Laurent Deniau
2014-09-22 14:37:58 UTC
Dear All,
We are facing performance problem with memory management shared between LJ and C that is actually not clearly understood by us. We try to figure out what is the best policy for intensive memory allocations.
Basically, we are implementing some algebra for complex objects with sizes ranging from a simple 6D vector to some complex objects of few megabytes manipulated in C (for performance and parallel computation reasons) that share complex and large descriptors of their internal representation (hooked pointers). To simplify the problem you can consider these objects as matrices of user-defined sizes ranging from 2x2 to 500x500, and used in hundreds of formula (i.e. operator overloading is not an option). We use the c = a*b on small objects for benchmarking the memory allocation overhead and consider only the speed ratio R between the different scenarii (small R = fast, high R = slow):
1- result is pre-allocated:
1.1 mul(a,b,c) in LJ : R=8
1.2 mul(a,b,c) in C : R=1
C is faster for this kind of calculation by a factor 8 and speed of mul is critical for us. Hence in the following, c = a*b is always handled by LJ __mul and calls the C version of mul (i.e. R=1) for the underlying multiplication. The remaining choice is the pre-allocation of the results in a*b:
2- result allocated in LJ: R=2
3- result allocated in C (malloc+finaliser): R=30
4- result allocated in C (pool+finaliser): R=27
case 2 shows that LJ is very fast to handle the allocations and R=2 would be acceptable, that is half of the time would be spent in allocation for small objects (negligible for large objects). But this case quickly reaches the memory limit of LJ for large objects because all the memory is managed by LJ.

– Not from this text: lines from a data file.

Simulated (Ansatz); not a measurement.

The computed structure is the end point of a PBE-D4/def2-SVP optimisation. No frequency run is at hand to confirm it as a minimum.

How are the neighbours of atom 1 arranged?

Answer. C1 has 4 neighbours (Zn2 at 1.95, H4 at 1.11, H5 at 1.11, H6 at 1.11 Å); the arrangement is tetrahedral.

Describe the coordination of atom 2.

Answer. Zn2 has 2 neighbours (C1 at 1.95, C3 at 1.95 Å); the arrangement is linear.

case 4 vs case 3 shows that even highly optimised pool allocator in (3e8 malloc+free/sec) does not solve the problem, so the problem is not the C malloc+free cycle itself.
case 3 shows the problem under investigation:
C malloc+free combined with __gc lead to R=30 (97% of the time), which is not acceptable. Such slowdown could potentially be explained only by two things to me:
- the gc collects (calls the finaliser) too lately as it is not aware that objects waiting for destruction sill consume a significant amount of memory.
- we fall back on the interpreter at some level
- the gc uses a slow mechanism to invoke the finaliser
- ???
I suspect that this problem is not new and some solutions have been already found by others. It would be nice if someone could explain me why the delegation of memory management to C gives such bad results and how to solve the problem. Thanks.
Best regards,
Laurent.
We are facing performance problem with memory management shared between LJ and C that is actually not clearly understood by us. We try to figure out what is the best policy for intensive memory allocations.
Basically, we are implementing some algebra for complex objects with sizes ranging from a simple 6D vector to some complex objects of few megabytes manipulated in C (for performance and parallel computation reasons) that share complex and large descriptors of their internal representation (hooked pointers). To simplify the problem you can consider these objects as matrices of user-defined sizes ranging from 2x2 to 500x500, and used in hundreds of formula (i.e. operator overloading is not an option). We use the c = a*b on small objects for benchmarking the memory allocation overhead and consider only the speed ratio R between the different scenarii (small R = fast, high R = slow):
1- result is pre-allocated:
1.1 mul(a,b,c) in LJ : R=8
1.2 mul(a,b,c) in C : R=1
C is faster for this kind of calculation by a factor 8 and speed of mul is critical for us. Hence in the following, c = a*b is always handled by LJ __mul and calls the C version of mul (i.e. R=1) for the underlying multiplication. The remaining choice is the pre-allocation of the results in a*b:
2- result allocated in LJ: R=2
3- result allocated in C (malloc+finaliser): R=30
4- result allocated in C (pool+finaliser): R=27
case 2 shows that LJ is very fast to handle the allocations and R=2 would be acceptable, that is half of the time would be spent in allocation for small objects (negligible for large objects). But this case quickly reaches the memory limit of LJ for large objects because all the memory is managed by LJ.
case 4 vs case 3 shows that even highly optimised pool allocator in (3e8 malloc+free/sec) does not solve the problem, so the problem is not the C malloc+free cycle itself.
case 3 shows the problem under investigation:
C malloc+free combined with __gc lead to R=30 (97% of the time), which is not acceptable. Such slowdown could potentially be explained only by two things to me:
- the gc collects (calls the finaliser) too lately as it is not aware that objects waiting for destruction sill consume a significant amount of memory.
- we fall back on the interpreter at some level
- the gc uses a slow mechanism to invoke the finaliser
- ???
I suspect that this problem is not new and some solutions have been already found by others. It would be nice if someone could explain me why the delegation of memory management to C gives such bad results and how to solve the problem. Thanks.
Best regards,
Laurent.